“Music confers upon human language addressed to God the
appropriate silence and mystery required by prayer. Music is the language of the soul made
audible especially as music is the performative mode of the prayer and ritual
engagement of a community” (Don Saliers) The author is saying that ordered
sound shapes our thoughts into distinctive forms of affection and receptivity.
Let me illustrate.
For those of you who ever played jump rope—especially double dutch—you will
recall that there was a narrative ritual to the game. As you jumped you recited a verse. Ours was “Cinderella,
dressed in yellow/Went upstairs to kiss her fellow/Made a mistake/And kissed a
snake/How many doctors/Did it take/1, 2, 3, 4, 5. . . . “(with a speed up of
the rope turning for the counting). As you analyze this you discover that children
have to learn to accent the words just so.

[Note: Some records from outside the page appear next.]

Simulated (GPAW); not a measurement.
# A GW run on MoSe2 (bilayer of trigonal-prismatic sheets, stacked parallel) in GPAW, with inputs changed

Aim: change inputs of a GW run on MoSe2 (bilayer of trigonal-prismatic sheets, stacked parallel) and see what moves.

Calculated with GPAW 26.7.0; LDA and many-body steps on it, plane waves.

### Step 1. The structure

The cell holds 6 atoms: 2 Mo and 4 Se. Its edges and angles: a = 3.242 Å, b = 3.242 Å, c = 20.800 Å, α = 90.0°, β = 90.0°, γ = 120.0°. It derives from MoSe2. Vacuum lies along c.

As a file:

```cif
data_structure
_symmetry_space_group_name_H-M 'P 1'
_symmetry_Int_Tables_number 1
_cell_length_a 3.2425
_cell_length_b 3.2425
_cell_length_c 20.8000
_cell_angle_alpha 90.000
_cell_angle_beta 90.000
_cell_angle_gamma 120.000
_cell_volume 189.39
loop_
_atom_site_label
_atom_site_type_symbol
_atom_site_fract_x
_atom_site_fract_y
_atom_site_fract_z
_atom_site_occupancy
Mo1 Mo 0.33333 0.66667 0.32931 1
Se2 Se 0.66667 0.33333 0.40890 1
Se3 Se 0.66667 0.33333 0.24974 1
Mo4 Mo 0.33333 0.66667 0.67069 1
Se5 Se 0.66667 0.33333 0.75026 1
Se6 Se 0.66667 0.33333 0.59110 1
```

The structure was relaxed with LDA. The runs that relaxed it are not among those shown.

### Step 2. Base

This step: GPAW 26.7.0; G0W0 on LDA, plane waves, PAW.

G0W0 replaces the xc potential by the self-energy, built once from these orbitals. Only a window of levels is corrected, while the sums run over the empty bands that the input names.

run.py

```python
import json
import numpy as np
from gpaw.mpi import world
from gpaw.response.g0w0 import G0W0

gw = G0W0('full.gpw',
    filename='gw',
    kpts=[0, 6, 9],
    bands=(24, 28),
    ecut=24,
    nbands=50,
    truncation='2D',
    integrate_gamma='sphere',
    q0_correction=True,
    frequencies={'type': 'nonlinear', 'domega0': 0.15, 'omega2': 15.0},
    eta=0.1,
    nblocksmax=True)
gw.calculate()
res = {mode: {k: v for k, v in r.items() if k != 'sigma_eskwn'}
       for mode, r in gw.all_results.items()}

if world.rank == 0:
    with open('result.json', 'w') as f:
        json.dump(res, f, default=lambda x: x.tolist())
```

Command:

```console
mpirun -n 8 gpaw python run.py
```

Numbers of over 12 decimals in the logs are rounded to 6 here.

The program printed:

The movements could become quite complex yet the rules remain simple: “don’t
miss the skips, know the words, and do it all in a right spirit.” The words,
the singing, and the movements were learned together. This image becomes a
wonderful metaphor for the formative and expressive power of congregational
participation in worship through established rituals. When you fuse together ordered sound, and
ordered movement the result is a communal sense of shared narrative.
I haven’t tried it for a while, but I would be willing to
bet that my body still remembers and would react accordingly if I were to once
again engage in the game of jump rope. The body remembers shared music making
long after the mind may be dimmed. This is very evident to those of us who have
participated in nursing home worship services.
“Music has the power to encode and convey memory with
powerful associations.” Ask those of us
who lived through the civil rights movement and associate the song “We Shall
Overcome” with courage, pain and suffering.
Because we live through time, music is probably the most natural medium
for coming to terms with the relatively short time span we are all given. Music helps us to transcend time and come to
terms with it. “Our lives, like music,
have pitch, tempo, tone, release, dissonance, harmonic convergence, as we move through
times of grief, delight, hope, anger, and joy. In short, music has this deep
affinity to our spiritual temperament and desire” (Saliers).
It is no small thing when a congregation comes together for
worship and engage in song for to do so effectively requires deep memory. The act of singing praise, lament,
thanksgiving, and intercession goes beyond the surface of words and musical
score. If the text and musical form are
adequate to mystery, suffering, and to the deeper range of emotions then the
soul becomes open to the transforming grace of the Spirit.
Since I have already quoted heavily from Don Saliers let me end
with his words: “Music can thus express the verbally inexpressible. For the tension between what we see and have
not yet seen, what we hear and have not yet heard, is the pattern that a
theological interpretation of life offers.
Music has the power to engage more than the sense…This means that
ordered sound must make connection with attitudes, beliefs, and sustained ways
of viewing the world…shaping and expressing that [which] leads to a theological
interpretation” of the Christian life.